The City Council is expected to begin reviewing legislation next month that would transfer administration of Hemming Plaza from the city to a private nonprofit corporation.

A Request for Proposals to manage the park and schedule programming yielded in December a single response, that from Friends of Hemming Plaza. The group’s proposal specified a $915,000 budget for the first year of operation with the city covering $765,000 of the cost.

Since then, the Downtown Investment Authority has adopted an 18-month, $1.25 million budget for the private operation of the 1-square-block park adjacent to City Hall, the Museum of Contemporary Art Jacksonville, the Main Library and the Bryan Simpson U.S. Courthouse.

The city Parks & Recreation Department has earmarked $200,000 per year for operation of the park and the prospective new administrator has agreed to raise $250,000, said Bill Prescott, a Friends of Hemming Plaza board member.

“The $1 million is there to operate the park,” he said Wednesday at a meeting of the board of directors of Downtown Vision Inc., of which he also is a member.

Other Friends’ board members include DVI Executive Director Terry Lorince; Cultural Council of Greater Jacksonville board chair Diane Brunet-Garcia; Tony Allegretti, a JAX Chamber official who’s soon to become executive director of the Cultural Council; Vince Cavin, director of operations and finance for One Spark; and Wayne Wood.

Prescott said assuming City Council approves funding the Friends, the organization plans to hire at least three full-time management positions. He said DVI will “leverage Block by Block,” the subcontractor that operates the Downtown Ambassador program for DVI, to provide maintenance services in the plaza.

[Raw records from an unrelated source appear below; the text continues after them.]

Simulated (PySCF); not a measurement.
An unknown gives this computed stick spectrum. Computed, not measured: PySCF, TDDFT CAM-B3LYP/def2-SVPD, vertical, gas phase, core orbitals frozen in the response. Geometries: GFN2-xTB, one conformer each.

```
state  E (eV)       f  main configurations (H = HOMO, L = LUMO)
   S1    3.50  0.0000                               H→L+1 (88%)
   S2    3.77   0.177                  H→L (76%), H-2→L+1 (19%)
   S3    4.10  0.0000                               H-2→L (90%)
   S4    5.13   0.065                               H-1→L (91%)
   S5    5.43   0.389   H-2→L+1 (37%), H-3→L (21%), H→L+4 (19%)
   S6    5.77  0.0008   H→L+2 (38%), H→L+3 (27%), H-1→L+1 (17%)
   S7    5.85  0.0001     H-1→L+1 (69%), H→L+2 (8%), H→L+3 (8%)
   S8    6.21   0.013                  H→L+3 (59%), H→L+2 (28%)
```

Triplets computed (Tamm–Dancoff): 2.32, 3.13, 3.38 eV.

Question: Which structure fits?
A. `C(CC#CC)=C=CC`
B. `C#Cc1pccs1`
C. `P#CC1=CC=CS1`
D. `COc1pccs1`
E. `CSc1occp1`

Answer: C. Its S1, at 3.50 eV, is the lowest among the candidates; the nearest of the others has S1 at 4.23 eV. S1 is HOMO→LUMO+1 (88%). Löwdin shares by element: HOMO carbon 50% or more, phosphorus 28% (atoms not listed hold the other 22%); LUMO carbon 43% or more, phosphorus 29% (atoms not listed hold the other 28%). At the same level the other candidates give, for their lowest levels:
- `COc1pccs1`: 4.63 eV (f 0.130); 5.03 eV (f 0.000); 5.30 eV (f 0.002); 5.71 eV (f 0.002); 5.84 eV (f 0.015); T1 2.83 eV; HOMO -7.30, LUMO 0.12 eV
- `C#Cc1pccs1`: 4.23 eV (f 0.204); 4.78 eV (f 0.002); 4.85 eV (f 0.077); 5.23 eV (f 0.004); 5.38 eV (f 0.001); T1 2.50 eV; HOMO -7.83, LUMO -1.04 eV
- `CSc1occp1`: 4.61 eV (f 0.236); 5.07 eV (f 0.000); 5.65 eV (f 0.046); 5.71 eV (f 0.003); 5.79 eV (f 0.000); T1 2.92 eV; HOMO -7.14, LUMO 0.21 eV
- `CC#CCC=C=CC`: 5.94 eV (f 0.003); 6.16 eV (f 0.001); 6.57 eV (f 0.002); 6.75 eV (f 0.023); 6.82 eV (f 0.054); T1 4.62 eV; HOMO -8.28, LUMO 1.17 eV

Purchase of new street furniture and maintenance equipment, including a pressure washer, will cost about $150,000 and the city might furnish office space for the Friends in the Ed Ball Building near the plaza, Prescott said.

District 4 City Council member Don Redman, whose district includes Hemming Plaza, said Wednesday he’s optimistic his colleagues will approve funding the plan.

“I think the City Council will be on board. They want to see a change,” he said.